This. It would be nice to know their focus one way or the other. I'm not likely to be interested in a technology-oriented series; it's just not my thing. If they decide to be more driver-focused, I might find it worth taking another look.
Just me.
Not just you. Driver popularity is what drives nascar. Driver popularity is what drives Indycar. Most F1 fans I talk to care more about drivers than manufacturers.
Sportscars are different because they always have at least two drivers in the car. I have my favorite drivers, but any more I cheer for whomever is the best running privateer on any particular weekend. It's more fun to see someone with a small budget and a Ligier win than a factory Cadillac. While the storyline of sportscars racing is manufacturers beating each other's brains out, it's was also (in the past) seeing the privateers running customer cars and giving the factory cars a bad time, and sometimes even berating them. So, sportscars are not really so much about the drivers, and more about the makes and teams. . That's why I believe the technology belongs in sportscars.
Formula One can still be a technology showcase, but they have to find a way to eliminate the disparity. The disparity is why you don't see the drivers battling wheel to wheel as much as, say, IMSA, where the cars are performance balanced. I don't want an F1 BOP, but I do want the tail of the field to be much closer to the front. As it is, even when the big teams have disastrous races, the small teams are so far behind they can never take advantage of that.
I don't know how you could eliminate disparity in F1 and still keep it pure, except to start off getting rid of the fake things like mandatory option tires, DRS, and grid penalties. Fake things never produce good racing.
Simplify the aerodynamics and get rid of the barge boards and wollybobble tack on pieces. Make them run small, single or double element wings with flat end plates. Then give them some bigassed ground effects tunnels and big powerful motors.
Simplifying the aero would go a long way toward eliminating the performance gap. It would also allow the cars behind to run in cleaner air and maybe actually get into the fight.

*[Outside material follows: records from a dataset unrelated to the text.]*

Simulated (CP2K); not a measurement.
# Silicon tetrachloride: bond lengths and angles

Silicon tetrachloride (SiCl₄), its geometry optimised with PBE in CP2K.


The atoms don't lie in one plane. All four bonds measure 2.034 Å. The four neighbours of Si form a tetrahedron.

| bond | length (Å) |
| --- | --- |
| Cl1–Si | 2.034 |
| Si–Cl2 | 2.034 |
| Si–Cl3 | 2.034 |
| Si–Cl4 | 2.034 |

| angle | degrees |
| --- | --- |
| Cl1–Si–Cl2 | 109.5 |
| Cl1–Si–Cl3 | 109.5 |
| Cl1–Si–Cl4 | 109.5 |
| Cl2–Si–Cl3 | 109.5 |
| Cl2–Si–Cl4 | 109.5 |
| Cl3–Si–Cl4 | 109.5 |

As far as engines, you can't even see them, so who cares? Just make the motors simple and get the power from displacement. I can imagine with today's technology a 3 liter motor would make terrifying power. Here's another example: The 4.2 liter Gibson P2 motor makes 600hp and will run 24 hours wide open. I'm not saying we should have a spec motor like that, but you can easily see that displacement and lower revs can produce power and stunning reliability. I'm betting a Gibson in a F1 car could easily run half a season.